This weeks’ excursion to Eastern State Penitentiary (ESP) was my first visit exploring the site. Last year, I volunteered at Bache-Martin Elementary School located directly behind the penitentiary. My first time traveling to the school, I only saw the back walls and I remember wondering if a prison could be detrimental to the student’s learning. However, I soon realized it was not just any prison, but Eastern State, a historical monument. Its presence enriches the surrounding community and acts as a central reference point for locals.
The historical importance of ESP continues to increase tourism into the surrounding area. As the world’s first penitentiary, its purpose was to aid inmates’ rehabilitation through silent confinement. The walls are deteriorating, but are not being renovated; this physical evidence adds to the sense of place and proves its history. Sparse images on the walls depict influential famous Philadelphia figures such as Benjamin Franklin and Benjamin Rush, placing the Penitentiary in context with visitors’ common knowledge of the city and illuminating its significance. Its change over time from a place of individual confinement to a incarcerated community. As development and expansion increased inside the walls, a separate community formed in the surrounding area. After its closing and establishment as a museum, these communities converged. ESP was originally 2 miles outside of Philadelphia city limits, but currently rests in the center of a prospering community.

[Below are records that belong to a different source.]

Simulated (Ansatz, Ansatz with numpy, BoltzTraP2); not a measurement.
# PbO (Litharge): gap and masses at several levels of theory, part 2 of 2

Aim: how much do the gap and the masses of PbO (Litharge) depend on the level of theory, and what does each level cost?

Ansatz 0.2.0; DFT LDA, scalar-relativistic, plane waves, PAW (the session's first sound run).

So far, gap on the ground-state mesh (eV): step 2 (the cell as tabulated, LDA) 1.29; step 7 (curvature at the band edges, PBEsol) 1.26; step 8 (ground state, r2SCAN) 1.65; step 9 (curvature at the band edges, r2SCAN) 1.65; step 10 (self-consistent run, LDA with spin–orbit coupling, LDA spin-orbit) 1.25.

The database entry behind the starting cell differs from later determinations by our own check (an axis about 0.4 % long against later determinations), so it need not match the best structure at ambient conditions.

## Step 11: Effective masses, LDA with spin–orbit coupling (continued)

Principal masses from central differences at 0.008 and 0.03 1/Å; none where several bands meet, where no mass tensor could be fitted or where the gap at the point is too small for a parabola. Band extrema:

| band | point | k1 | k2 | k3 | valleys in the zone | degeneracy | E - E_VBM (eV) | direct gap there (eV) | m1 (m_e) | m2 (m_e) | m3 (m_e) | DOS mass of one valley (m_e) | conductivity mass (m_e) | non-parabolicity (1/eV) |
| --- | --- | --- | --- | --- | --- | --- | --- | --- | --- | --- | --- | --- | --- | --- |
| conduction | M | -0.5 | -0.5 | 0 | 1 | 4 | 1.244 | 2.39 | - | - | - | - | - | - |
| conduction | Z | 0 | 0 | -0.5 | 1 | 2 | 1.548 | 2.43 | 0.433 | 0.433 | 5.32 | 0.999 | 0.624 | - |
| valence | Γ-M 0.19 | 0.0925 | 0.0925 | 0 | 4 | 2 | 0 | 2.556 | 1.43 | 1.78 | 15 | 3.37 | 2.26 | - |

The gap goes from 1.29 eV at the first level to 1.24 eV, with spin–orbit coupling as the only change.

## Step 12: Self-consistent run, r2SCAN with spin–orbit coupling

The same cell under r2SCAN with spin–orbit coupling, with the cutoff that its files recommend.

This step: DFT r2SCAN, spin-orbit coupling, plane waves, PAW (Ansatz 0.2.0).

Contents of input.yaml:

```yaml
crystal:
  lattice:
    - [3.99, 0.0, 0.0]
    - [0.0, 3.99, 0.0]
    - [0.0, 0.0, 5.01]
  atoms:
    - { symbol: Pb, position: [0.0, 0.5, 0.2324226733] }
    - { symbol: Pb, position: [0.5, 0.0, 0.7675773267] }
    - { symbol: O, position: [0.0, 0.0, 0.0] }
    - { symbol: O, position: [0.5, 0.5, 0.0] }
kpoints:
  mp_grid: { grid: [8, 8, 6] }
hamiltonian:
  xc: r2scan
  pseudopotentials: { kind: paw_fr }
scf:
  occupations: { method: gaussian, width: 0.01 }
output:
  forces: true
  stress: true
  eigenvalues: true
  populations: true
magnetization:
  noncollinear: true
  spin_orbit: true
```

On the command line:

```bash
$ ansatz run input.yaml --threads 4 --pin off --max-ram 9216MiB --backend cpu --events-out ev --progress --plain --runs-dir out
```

Community is the formation of “collective identities” the sense of “belonging” (Crooke 174). The neighborhood surrounding the school and ESP is well kept, possibly due to the importance and popularity of the neighborhood’s central ESP. Bache-Martin’s small playground is also located on ESP grounds and is maintained by Friends of Eastern State Penitentiary Park. The school administrators recently received a grant from Friends to improve their annual fall festivals. Supporters of ESP involved in the maintenance of the site are also involved in community development. ESP is the community; the attention and publicity it has received is cause for investments. This monetary support in turn built the neighborhoods and continues to give them cause for rehabilitation.
Connections between museums and surrounding communities are increasing survival tactics benefiting both the site and its locals. It is often employed by museums and embraced by the community. It also promotes cooperation and aids in solving local social problems such as crime (Crooke 182). I continue to support the integration of haunted tours into museum programming because it increases revenue which then is recycled into the surrounding community. However, it should be required that any lack of historical accuracy should be explained to visitors. Visitors enter with a preconceived notions of fear associated with prisons and especially confinement. ESP cannot nullify these socially perceived connotations, but they can help provide the educate visitors about the foundations for these fears.